Symbolic of their common work toward unity and reconciliation, representatives from six Christian denominations jointly served Holy Communion to a congregation filled with worshippers from a diverse body of Christian communities here last week.
Churches Uniting in Christ (CUIC) kicked off its January 28–30 plenary with opening worship and a celebration of the Lord’s Supper. Held at St. Peter African Methodist Episcopal (AME) Church, the host church, the worship service accentuated the group’s historic and ongoing commitment to work together to be change agents in the world.
Also significant during the group’s meeting was its decision to “reaffirm our mutual recognition of ministries and ask each communion to celebrate it in a national/general gathering; encourage national, regional, and local joint liturgical celebrations that lift up our one shared baptism and the call to ministry we share; … [and] encourage a commitment to including CUIC representatives at ordinations and installations.”
“Regardless of how we name ourselves denominationally, we all claim a common brotherhood and sisterhood through Jesus Christ,” said Bishop Teresa Snorton with the Christian Methodist Episcopal (CME) Church and the newly elected president of CUIC.
“It’s very important that an organization like CUIC be ready to lead the way in helping the faith community express a message that offers hope, a message that continues to do as scripture says: be an advocate for justice and be ones that work until righteousness rolls down.”

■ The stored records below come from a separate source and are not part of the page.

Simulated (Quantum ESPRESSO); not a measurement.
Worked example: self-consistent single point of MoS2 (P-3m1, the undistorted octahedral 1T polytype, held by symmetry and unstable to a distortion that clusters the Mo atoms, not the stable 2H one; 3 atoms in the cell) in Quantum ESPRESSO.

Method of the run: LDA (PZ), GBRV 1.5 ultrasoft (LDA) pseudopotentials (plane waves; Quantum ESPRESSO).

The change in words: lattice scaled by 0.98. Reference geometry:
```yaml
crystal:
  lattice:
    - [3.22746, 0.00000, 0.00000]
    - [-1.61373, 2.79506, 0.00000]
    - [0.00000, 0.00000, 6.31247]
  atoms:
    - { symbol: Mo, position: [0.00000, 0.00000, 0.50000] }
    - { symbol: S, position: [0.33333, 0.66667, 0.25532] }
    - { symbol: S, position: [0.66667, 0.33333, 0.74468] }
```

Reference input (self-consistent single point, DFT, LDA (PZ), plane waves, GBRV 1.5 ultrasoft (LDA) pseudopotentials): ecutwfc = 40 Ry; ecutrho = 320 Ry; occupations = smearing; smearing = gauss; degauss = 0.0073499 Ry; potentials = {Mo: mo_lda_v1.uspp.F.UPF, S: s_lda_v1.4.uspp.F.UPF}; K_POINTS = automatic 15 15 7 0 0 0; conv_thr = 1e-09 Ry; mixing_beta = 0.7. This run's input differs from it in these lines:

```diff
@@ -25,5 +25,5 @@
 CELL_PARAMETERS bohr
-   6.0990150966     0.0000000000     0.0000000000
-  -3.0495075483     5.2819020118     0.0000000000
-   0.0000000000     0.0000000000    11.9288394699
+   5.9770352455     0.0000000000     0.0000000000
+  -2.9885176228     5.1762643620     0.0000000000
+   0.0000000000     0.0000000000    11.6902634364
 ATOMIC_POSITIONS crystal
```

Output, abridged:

CUIC member churches are the African Methodist Episcopal Church, the African Methodist Episcopal Zion Church, the Christian Church (Disciples of Christ), the Christian Methodist Episcopal Church, the Episcopal Church, the International Council of Community Churches, the Moravian Church (Northern Province), the Presbyterian Church (U.S.A.), the United Church of Christ, and the United Methodist Church. The Evangelical Lutheran Church in America is a partner in mission and dialogue.
Leading the way by CUIC means both working as an organization to address critical issues such as racial injustice and shifting from an inward focus as individual member communities.
Focused work groups, dialogues among the various denominational heads, plenary discussions, Bible study, and worship all provided venues during the gathering for CUIC to do the challenging work necessary to “lead the way.”
“One of the most exciting work groups we had was on white supremacy and the Christian identity of white supremacy groups, and that was facilitated by the Southern Poverty Law Center,” said the Reverend Robina Winbush, CUIC past president and director of ecumenical relations for the PC(USA).
“It began an excellent conversation in not only who and what white supremacy groups are, but also how our churches need to begin to counter that and respond, whether it’s in our teaching or our preaching or our curriculum, to build community and counter the radicalization particularly of young white men.”
Other work groups focused on “Racial and Social Justice Formation in Action,” “Youth and Young Adult Alliances,” “Signs of Reconciliation: Tools for Local CUIC Congregations to Come Together,” and “Changes in Ordained Ministries with CUIC Churches.”
CUIC was particularly challenged to shift from its inward focus and move beyond its seats of comfort and privilege in a sermon by the Reverend Waltrina Middleton, associate for national youth event programming with the UCC.
Entitled “Repairers of the breech, where have all the prophets gone,” Middleton’s sermon “challenged us to reclaim our prophetic voice, and to realize that the church can no longer continue to be dismissive, disrespectful, and unconcerned with those who are on the margins of life and who are dealing with the brunt of racism in our communities,” Winbush said. “She challenged us to be prophets who are committed to the healing and the transformation of the world.”
Snorton said in many ways the communities that are members of CUIC “have had the luxury of having an inward focus. But the intensity of what’s happening in the broader culture almost is like a new call, a call to come out from the places where we have found comfort and security and where we have a sense of knowing what we are doing.”
CUIC must now “face a context where we may not know what we’re doing, but if we trust God, we trust that God will lead us in the direction that we need to go,” she said. “And the real beauty of CUIC is that we don’t do that alone. We do it together as the body of Christ.”
Joining Snorton in CUIC leadership for the next two years are Abraham Wright with the International Council of Community Churches, vice president; the Reverend Hermann Weinlick with the Moravian Church (Northern Province), secretary; and the Reverend Karen Georgia Thompson with the United Church of Christ, treasurer.